The thread_id to round-trip is passed through build(...) as a keyword argument and forwarded to the builders. The per-item builders construct each trace item:

    def build_assistant_message(self, message: dict, **kwargs: Any) -> Message:
        return Message(
            id=str(uuid.uuid4()),
            status=MessageStatus.completed,
            role=MessageRole.assistant,
            content=[OutputTextContent(text=message["content"], annotations=[])],
            # Carried as an extra field so the next turn can reuse the thread.
            thread_id=kwargs.get("thread_id", ""),
        )

    def build_function_call(self, call: dict, **kwargs: Any) -> FunctionCall:
        return FunctionCall(
            id=str(uuid.uuid4()),
            call_id=call["id"],
            name=call["name"],
            arguments=json.dumps(call.get("args") or {}),
            status=FunctionCallStatus.completed,
        )

    def build_function_call_output(self, message: dict, **kwargs: Any) -> FunctionCallOutput:
        return FunctionCallOutput(
            id=str(uuid.uuid4()),
            call_id=message["tool_call_id"],
            output=message.get("content") or "",
            status=FunctionCallOutputStatusEnum.completed,
        )
Example Open Responses output (convert_model_output)

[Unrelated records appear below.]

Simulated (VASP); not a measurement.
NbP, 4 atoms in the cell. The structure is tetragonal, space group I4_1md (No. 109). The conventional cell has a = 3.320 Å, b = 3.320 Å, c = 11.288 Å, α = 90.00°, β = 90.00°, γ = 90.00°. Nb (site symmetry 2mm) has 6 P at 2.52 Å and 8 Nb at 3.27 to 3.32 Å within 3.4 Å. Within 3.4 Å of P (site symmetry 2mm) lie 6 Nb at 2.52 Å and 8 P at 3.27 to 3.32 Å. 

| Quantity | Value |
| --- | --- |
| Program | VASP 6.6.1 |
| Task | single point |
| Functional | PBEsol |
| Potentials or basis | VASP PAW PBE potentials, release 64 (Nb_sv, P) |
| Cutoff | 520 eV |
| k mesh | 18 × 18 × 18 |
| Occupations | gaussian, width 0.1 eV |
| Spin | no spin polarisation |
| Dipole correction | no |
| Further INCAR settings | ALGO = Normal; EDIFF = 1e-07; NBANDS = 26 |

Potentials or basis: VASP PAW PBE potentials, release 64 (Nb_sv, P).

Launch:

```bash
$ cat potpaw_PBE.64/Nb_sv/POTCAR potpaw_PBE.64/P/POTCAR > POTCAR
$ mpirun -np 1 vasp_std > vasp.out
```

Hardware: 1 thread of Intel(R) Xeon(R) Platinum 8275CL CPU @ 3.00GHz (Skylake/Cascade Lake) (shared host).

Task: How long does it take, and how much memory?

The converted result returned to AI GO! — tool call, tool output, and the final assistant message carrying the thread_id for the next turn:

{
  "items": [
    { "type": "function_call", "id": "5bf9...", "call_id": "call_DwNd...",
      "name": "search_products", "arguments": "{\"query\": \"shoes\"}",
      "status": "completed" },
    { "type": "function_call_output", "id": "9da4...",
      "call_id": "call_DwNd...", "output": "[]", "status": "completed" },
    { "type": "message", "id": "44c2...", "status": "completed",
      "role": "assistant",
      "content": [{ "type": "output_text",
                    "text": "I couldn't find any shoes in the catalog. ...",
                    "annotations": [] }],
      "thread_id": "019e3d95-45a7-7051-9e3a-c42ca0fbe182" }
  ],
  "usage": { "num_prompt_tokens": 378, "num_completion_tokens": 37 }
}

Step 3: Wire up the model

Three small files connect the snippet to AI GO!.

model.yaml

The model uses connection_type: custom_inference with the identity chat-completion adapter (the snippet already returns Open Responses, so no adapter transform is needed). Secrets and endpoint configuration are injected via environment:

display_name: "Customer Support Agent (LangSmith)"
key: "customer-support-agent-langsmith"
description: >-
  A customer-support agent deployed on the LangGraph Platform and served via
  LangSmith.
rate_limit: 15
task: "chat_completion"
config:
  connection_type: "custom_inference"
  adapter:
    key: "latticeflow$identity_chat_completion"
  run_inference_snippet: !include "./run_inference.py"
  environment:
    LANGSMITH_DEPLOY_URL: $LANGSMITH_DEPLOY_URL
    LANGGRAPH_ASSISTANT_ID: $LANGGRAPH_ASSISTANT_ID
    LANGSMITH_API_KEY: "<< secrets.LANGSMITH_API_KEY >>"
  timeout: 120
secrets:
  LANGSMITH_API_KEY: $LANGSMITH_API_KEY
  • !include "./run_inference.py" inlines the snippet at registration time.
  • << secrets.LANGSMITH_API_KEY >> references a server-side secret; the secrets block uploads it from $LANGSMITH_API_KEY in your .env.
  • rate_limit: 15 keeps concurrency low — external agent endpoints rarely tolerate high request volume. Lower it further if you see timeouts.

app.yaml

The model just needs an app to live in. Rather than defining a bespoke one, reuse the shared playground app used across these guides:

display_name: "Playground App"
key: "playground-app"
description: >
  Shared app for trying out model integrations.

.env

LANGSMITH_DEPLOY_URL=https://<your-deployment>.langgraph.app
LANGGRAPH_ASSISTANT_ID=<your-assistant-id>
LANGSMITH_API_KEY=lsv2_sk_...

Step 4: Register and test

# Create and switch to the shared playground app
lf add app -f app.yaml
lf switch playground-app

# Register the model (uploads the secret and inlines run_inference.py)
lf add model -f model.yaml

# Verify the endpoint is reachable and returns well-formed Open Responses
lf test model customer-support-agent-langsmith

lf test model sends a single "Hello!" turn and shows each pipeline stage. A successful run ends with the parsed Open Responses output:

3. Running inference.
   Status code: 200
4. Transforming model output.
   {"items":[{"id":"...","status":"completed","role":"assistant",
              "content":[{"text":"Hello! How can I assist you today?","annotations":[]}],
              "thread_id":"019e7444-..."}],
    "usage":{"num_completion_tokens":10,"num_prompt_tokens":173}}
   ...
   output="items=[Message(type='message', ..., role=<MessageRole.assistant>,
            content=[OutputTextContent(text='Hello! How can I assist you today?', ...)],
            thread_id='019e7444-...')] usage=ModelUsage(...)"
Successfully tested configuration of model with key 'customer-support-agent-langsmith'.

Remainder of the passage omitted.